European markets closed higher for the second day in a row, after the latest US inflation numbers for May came in at a two-year low, and speculation about further Chinese stimulus measures boosted sentiment. US markets followed suit, although the enthusiasm and gains were tempered ahead of today’s US Federal Reserve meeting, as caution set in ahead of the rate announcement.
Having seen the US consumer price index (CPI) for May come in at a two-year low of 4% yesterday, market expectations are for the US central bank to take a pause today, with a view to looking at a hike in July. Of course, this will be predicated on how the economic data plays out over the next six to seven weeks, but nonetheless the idea that you would commit to a hike in July begs the question, why not hike now and keep your options open regarding July, ensuring that financial conditions don’t loosen too much.
Today’s May producer price index (PPI) numbers are only likely to reinforce this more dovish tilt, if as expected we see further evidence of slowing prices, with core prices set to fall below 3% for the first time in over three years. Headline PPI is expected to slow to 1.5%, down from 2.3%.
When Fed officials set out the 'skip' mindset in their numerous briefings since the decision in May to remove the line that signalled more rate hikes were coming, there was always a risk that this sort of pre-commitment might turn out to be problematic. So, while markets are fully expecting the Fed to announce no change today, Powell’s biggest challenge will be in keeping the prospect of a July rate hike a credible outcome, while at the same time outlining the Fed’s economic projections for the rest of the year, as well as for 2024. In their previous projections they expected unemployment to rise to a median target of 4.5% by the end of this year. Is that even remotely credible now given we are currently at 3.7%, while its core PCE inflation target is 3.6%, and median GDP is at 0.4%.
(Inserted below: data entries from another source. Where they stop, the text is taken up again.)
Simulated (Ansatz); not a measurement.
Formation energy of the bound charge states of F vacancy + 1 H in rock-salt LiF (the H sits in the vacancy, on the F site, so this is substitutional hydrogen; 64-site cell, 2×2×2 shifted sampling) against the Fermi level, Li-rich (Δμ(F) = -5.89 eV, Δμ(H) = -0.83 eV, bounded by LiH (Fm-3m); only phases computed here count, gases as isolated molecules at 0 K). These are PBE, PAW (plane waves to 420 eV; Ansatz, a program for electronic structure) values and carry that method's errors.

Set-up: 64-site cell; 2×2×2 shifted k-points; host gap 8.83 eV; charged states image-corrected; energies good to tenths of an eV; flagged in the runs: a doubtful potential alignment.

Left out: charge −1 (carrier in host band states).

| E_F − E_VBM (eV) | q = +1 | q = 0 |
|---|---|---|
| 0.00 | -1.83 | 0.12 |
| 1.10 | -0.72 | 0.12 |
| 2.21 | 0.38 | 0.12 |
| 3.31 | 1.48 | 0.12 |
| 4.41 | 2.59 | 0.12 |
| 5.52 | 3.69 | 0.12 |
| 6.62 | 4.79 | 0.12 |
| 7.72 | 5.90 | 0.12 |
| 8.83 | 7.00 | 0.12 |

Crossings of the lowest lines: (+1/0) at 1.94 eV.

Before we get to the Fed meeting, the focus shifts back to the UK economy after yesterday’s unexpectedly solid April jobs data, as well as the sharp surge in wages growth, which prompted UK 2-year gilt yields to surge to their highest levels since 2008, up almost 25bps on the day. While unemployment slipped back to 3.8% as more people returned to the workforce, wage growth also rose sharply to 7.2%, showing once again the resilience of the UK labour market, and once again underlining the policy failures of the Bank of England in looking to contain an inflation genie that has got away from them.
This failure now has markets pricing in the prospect that we could see bank rate as high as 6% in the coming months, from its current 4.5%. The risk is that the Bank of England, stung by the fierce and deserved criticism coming its way, will now overreact at a time when inflation could start to come down sharply in the second half of this year.
So far this year the UK economy has held up reasonably well, defying the doomsters that were predicting a two-year recession at the end of last year. As things stand, we aren’t there yet, unlike Germany and the EU who are both in technical recessions. Sharp falls in energy prices have helped in this regard, and economic activity has held up well, with PMI activity showing a lot of resilience, however the biggest test is set to come given that most mortgage holders have been on fixed rates these past two years which are about to roll off.
As we look to today’s UK April GDP numbers, we’ve just come off a March contraction of -0.3%, which acted as a drag on Q1’s 0.1% expansion. The reason for the poor performance in March was due to various public sector strike action from healthcare and transport, which weighed heavily on the services sector, which saw a contraction of -0.5%. The performance would have been worse but for a significant rebound in construction and manufacturing activity, which rebounded strongly by 0.7%. This isn’t expected to be repeated in today’s April numbers, however there was still widespread strike action which is likely to have impacted on public services output.
The strong performance from manufacturing is also unlikely to be repeated, with some modest declines, however services should rebound to the tune of 0.3%, although the poor March number is likely to drag the rolling 3M/3M reading down from 0.1% to -0.1%.
EUR/USD – failed at the main resistance at the 1.0820/30 area, which needs to break to kick on higher towards 1.0920. We still have support back at the recent lows at 1.0635.
GBP/USD – finding resistance at trend line resistance from the 2021 highs currently at 1.2630. This, along with the May highs at 1.2680 is a key barrier for a move towards the 1.3000 area. We have support at 1.2450.
EUR/GBP – has slipped back from the 0.8615 area yesterday, however while above the 0.8540 10-month lows, the key day reversal scenario just about remains intact. A break below 0.8530 targets a move towards 0. 8350.
USD/JPY – looks set to retest the recent highs at 140.95, with the potential to move up towards 142.50. Upside remains intact while above 138.30.